The Dispute Over a Canadian Memoir and an Alleged Assault

A former friend of Canadian memoirist Leah McLaren alleges the writer assaulted her when they were children

Day one of the London Book Fair at Kensington Olympia on the 12th March 2019 in London in the United...
Sam Mellish/In Pictures/Getty Images
CONTROVERSIES

The Canadian writer Leah McLaren has, over a multi-decade career, earned a long and impressive resume: bylines in many of Canada’s most prominent newspapers, a monthly column in fashion magazine Flare, an auto-fictional CBC TV movie based on her dating life, and a short-lived CBC series adapted around the same idea. She has also, in that time, accumulated more than a few controversies.

There was the time in 2002, when she wrote a contentious Spectator cover story which concludes, as McLaren later put it, that “most British males were borderline alcoholic, fearful of women, socially and emotionally retarded and … probably repressed homosexuals as well.” There was the time in 2012, when she tried to sell her Victorian row house in Toronto in the pages of her own newspaper column. There was the notorious incident in 2017, when she wrote another Globe and Mail column describing how she once tried to breastfeed the baby of a Tory leadership candidate named Michael Chong, without Chong or his wife’s consent, and while McLaren herself was not even lactating.

And just two years ago, McLaren’s own mother, Cecily Ross, wrote a sprawling essay in the Literary Review of Canada detailing her childhood rape by a man “old enough to be [her] father” — after learning that McLaren had gotten a “major book deal” in which she planned to write about Ross’s rape herself. “I saw it as the appropriation of my story, a story that, if it is to be told at all, should be told by me,” Ross wrote. “After much negotiation, I asked her to drop the idea, and I assumed she had.” But she had not. The memoir in question, Where You End and I Begin, came out from Penguin Random House Canada last July.

Now, another of McLaren’s subjects has taken issue with their portrayal in the book. On Tuesday, McLaren’s former friend Zoe Greenberg, whom McLaren has mentioned in several columns, published a long Medium essay about Where You End and I Begin. In the essay, Greenberg alleges that McLaren and a male friend sexually assaulted her at a party in their teens, and that McLaren had written about it against her wishes. Greenberg writes:

The summer I turned 16 I was sexually assaulted by two of my friends. I was drunk. I was crying. I was barely conscious, on my back by the side of a pool. I didn’t want it. They both sexually assaulted me. He did, then she did.
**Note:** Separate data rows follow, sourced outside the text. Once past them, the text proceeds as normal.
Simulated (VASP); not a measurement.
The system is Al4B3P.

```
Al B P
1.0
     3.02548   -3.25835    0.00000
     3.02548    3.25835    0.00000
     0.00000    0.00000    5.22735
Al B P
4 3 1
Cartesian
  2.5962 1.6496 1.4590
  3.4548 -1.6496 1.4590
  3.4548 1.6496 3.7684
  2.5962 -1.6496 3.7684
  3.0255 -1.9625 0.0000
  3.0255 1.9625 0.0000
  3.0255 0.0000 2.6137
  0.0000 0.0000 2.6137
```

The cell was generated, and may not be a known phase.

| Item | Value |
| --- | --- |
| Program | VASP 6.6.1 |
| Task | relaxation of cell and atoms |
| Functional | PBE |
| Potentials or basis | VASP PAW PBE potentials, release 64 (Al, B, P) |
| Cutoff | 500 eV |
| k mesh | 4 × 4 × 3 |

Greenberg states that after the alleged assault, she ended her friendship with McLaren, though they maintained cordial contact. Per Greenberg, McLaren occasionally asked to write about her in her columns, but she declined. Greenberg says she never spoke of the teenage incident publicly — until “Leah McLaren, the woman who sexually assaulted me when we were teenagers, published a memoir where she depicted their attack on me as consensual.”

As Greenberg tells it, McLaren didn’t ask for permission to tell her story when she began writing her memoir, though she did adhere to some protocol. She allegedly informed Greenberg that she would “be depicted in the book, alongside the story of — how [McLaren] put it — ‘what happened.’” When Greenberg confronted her, McLaren allegedly apologized “for being an active participant” in an interaction that she apparently “always knew” was “awful” and “wrong.” Greenberg insisted she needed to consent to her public portrayal, and McLaren allegedly agreed. To ensure that McLaren kept that promise, Greenberg claims she recorded that conversation.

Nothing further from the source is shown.